LBK Democratic Club Board members Francine Achbar and Laurie Kreindler recently spoke with former Florida legislator and Congressional candidate Margaret Good about her efforts to build Democratic strength in Southwest Florida.


When she looks back at the outcome of the 2020 election, former State Representative Margaret Good sees a disturbing pattern in Florida – a steady increase in Republican voter registrations threatening to outpace Democratic numbers.


Statewide, Republicans now claim nearly the same number of registered voters as Democrats. Democrats hold only a microscopic lead – and it’s shrinking fast. The problem

is that Republicans have done a better job registering voters. Since 2016, they have increased their registrations by 14% statewide, while Florida Democrats have grown their base by just 9%.

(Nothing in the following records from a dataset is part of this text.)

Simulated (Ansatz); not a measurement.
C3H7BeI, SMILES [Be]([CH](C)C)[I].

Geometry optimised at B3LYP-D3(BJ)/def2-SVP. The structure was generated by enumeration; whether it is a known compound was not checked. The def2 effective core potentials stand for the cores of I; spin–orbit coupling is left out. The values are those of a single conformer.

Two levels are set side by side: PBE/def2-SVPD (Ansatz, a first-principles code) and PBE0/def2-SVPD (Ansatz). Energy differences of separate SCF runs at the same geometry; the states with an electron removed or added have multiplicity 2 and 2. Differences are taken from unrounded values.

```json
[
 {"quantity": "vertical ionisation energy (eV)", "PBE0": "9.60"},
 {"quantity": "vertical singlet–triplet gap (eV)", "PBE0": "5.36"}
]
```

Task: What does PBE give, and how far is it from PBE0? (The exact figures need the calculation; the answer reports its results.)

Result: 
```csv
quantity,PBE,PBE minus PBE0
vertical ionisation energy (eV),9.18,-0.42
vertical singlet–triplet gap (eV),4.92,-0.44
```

In the 2020 elections, Florida Democrats lost five seats in the state legislature and two seats in Congress. After successfully maintaining her seat in the Florida legislature in 2018, Good was defeated in her bid to replace seven-term Congressional incumbent Vern Buchanan.

As longtime Florida Democratic consultant Steve Schale is quoted as saying, “Without a full-frontal, professional, and accountable partisan effort to turn it around sometime before the end of this year, there will be more Republicans registered in Florida than Democrats — that has NEVER happened before.” (Source)


But Margaret Good has a plan to turn those numbers around.


She is Chairwoman of Build Local Power, a newly launched PAC that is the only independent Democratic organization in southwest Florida dedicated exclusively to voter registration, expanding on the local party’s efforts. Its goal is to register every possible Democrat in Sarasota and surrounding counties, which historically vote “red.”

While in major elections, Good says, the Democratic Party historically has focused on the big, high-profile areas such as the Miami and Orlando areas, there is real opportunity to pick up voters in less visible places.


“Florida used to look like a swing state,” she says, "but in 2020 it was not. If you look at the margins by which we are losing, it is clear that we as Democrats are not investing in every place we should. Democrats depend on South Florida and urban central Florida -- and then wish and pray for the rest.”


She notes that in 2019 Governor Ron DeSantis won by just 32,000 votes. By increasing our registrations, she is convinced, we could turn the tide.


The strategy for Build Local Power (BLP) is hyperlocal, on-the-ground community action. And hiring year-round paid staff who reflect the diversity of the people we aim to register. Rather than directing resources at communities only during key election periods, the plan is to “Build Local Power” that is sustainable year-round.


With evidence showing that large numbers of people moving to Florida are white and Republican, 54% of BLP’s registration targets people of color. Through door-to-door canvassing, BLP plans to ascertain community needs and work to help meet them. For example, if newly registered voters were to tell BLP Voter Registration Specialists that a bus line is needed in their community, BLP staff could work with the community to advocate for better transportation access.


“We need to turn up the volume. We want people on the street every single day helping to register potential Democratic voters. If you’re not working on the margins in red areas, you’re not going to win.”


Speaking of Presidential elections she says, “Democrats have always focused on the top of the ticket with a focus on urban core areas. In order to be competitive long-term, we need to think long term and judge our success by incremental wins.”


Good thinks it is essential for Democrats to wage campaigns for public office at all levels.

“With all these unfair policies against trans kids, local abortion bans, and attempts to control school curricula, we see a movement from the Right to create extremism in local government.


“But if we can flip just one County Commission seat or one school board seat, people will start to hear a different point of view. And if we can ‘Build Local Power’ by getting more Democrats into office at all levels, then we will have champions in local government who will stand up and act when they see injustice.”


Good and her team hope to raise $1.5K by October 2022 to pay for staff, canvassers, and literature. “At this point, nobody else has full-time paid staff on the ground in our area registering Democratic voters.” she says. “We have to build for long-term success.”